3. Needles, Tunnels, Lakes, Buffalo
Before heading to So Dak, we consulted with friends who grew up there and others who spent oodles of of time in the area. Interestingly, both seemed more enthused about Custer State Park than either of the National Parks. Custer State Park (shares a border with Wind Cave National Park), houses beautiful reservoirs (check out Center Lake for the beach and Sylvan Lake for beautiful rocks formations and a great walk around the perimeter), buffalo, needles (rocks that look like….you guessed it), tunnels of stone and spectacular views of the surrounding area. Hit Mt. Coolidge lookout to see Crazy Horse Monument, Mt. Rushmore and an overlook of the park. Bring a quarter to look through their viewers.

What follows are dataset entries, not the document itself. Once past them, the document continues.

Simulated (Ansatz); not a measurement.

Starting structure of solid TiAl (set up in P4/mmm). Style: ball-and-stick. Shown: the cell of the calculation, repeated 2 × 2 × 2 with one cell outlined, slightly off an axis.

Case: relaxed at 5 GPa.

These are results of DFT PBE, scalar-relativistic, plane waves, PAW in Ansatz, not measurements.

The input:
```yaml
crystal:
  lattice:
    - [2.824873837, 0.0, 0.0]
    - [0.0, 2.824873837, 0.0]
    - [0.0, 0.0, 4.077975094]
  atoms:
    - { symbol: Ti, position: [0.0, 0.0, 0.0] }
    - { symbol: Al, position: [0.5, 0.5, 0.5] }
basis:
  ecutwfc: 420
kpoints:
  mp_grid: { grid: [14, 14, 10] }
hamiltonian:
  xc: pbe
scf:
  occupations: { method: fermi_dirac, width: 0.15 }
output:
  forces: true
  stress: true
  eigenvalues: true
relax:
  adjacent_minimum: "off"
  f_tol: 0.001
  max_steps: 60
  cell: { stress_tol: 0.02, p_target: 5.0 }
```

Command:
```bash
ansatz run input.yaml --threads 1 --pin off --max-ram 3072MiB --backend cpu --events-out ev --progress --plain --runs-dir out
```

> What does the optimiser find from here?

My most cherished travel memories are those where I happen upon a magical and completely unexpected site or experience. Car-Henge, a few miles north of Alliance, Nebraska fit this bill exquisitely. Our drive back to Denver involved traversing the entire state of Nebraska on various two lane highways. (We had no real choice in small roads vs. big highways, but even if we did, the smaller highways, speed limit 65, are gobs more enjoyable.)
A few miles north of Alliance we drove past Car-Henge. Car-Henge, built as a memorial to the artist’s father on his father’s farm, is a replica of Stone Henge but made with with 39 cars of various models, makes and eras in stead of stones. Other, car art includes “The Fourd Seasons” a representation of growing of wheat in the summer, spring, fall and winter. It is free to visit, has a gift shop to pick up goodies and is a gem not be missed.
5. Fields of Sunflowers to Entertain on Your Road Trip
To the road trippers delight, eastern Wyoming and southern South Dakota’s rolling hills are frequently covered in rows and rows and rows of sunflowers. Pictures below are sunflowers from the Pine Ridge Native American Reservation.
6. Learn about Native Americans
I find myself increasingly infuriated as I travel around the United States, by not only what the “white man” (i.e. Europeans and those of European decent) did to Native Americans, but how we now spin this historic and ongoing human and cultural genocide. Point of interest after point of interest discusses, with bravado and pride, how this is the location some white European-decent dude conquered this or claimed that, not ever mentioning the “taking” came, and still comes, with enormous cultural and human decimation.
This was evident in the Badlands (the Native Americans claim this as their land, the National Park Service as theirs). We see this traveling through the “Reservations” where the land around the borders of the reservation is fertile while the land within it is sparse and barren. I saw this on a recent trip to Mackinac Island in Michigan where there are “Points of Interest” showing a smiling Native American taking to (submitting to?) the religion the missionaries were seemingly cramming down their throats. (Cramming down the throats part not shown or discussed as that would make us all look like ninnies and who wants to tell, that history?)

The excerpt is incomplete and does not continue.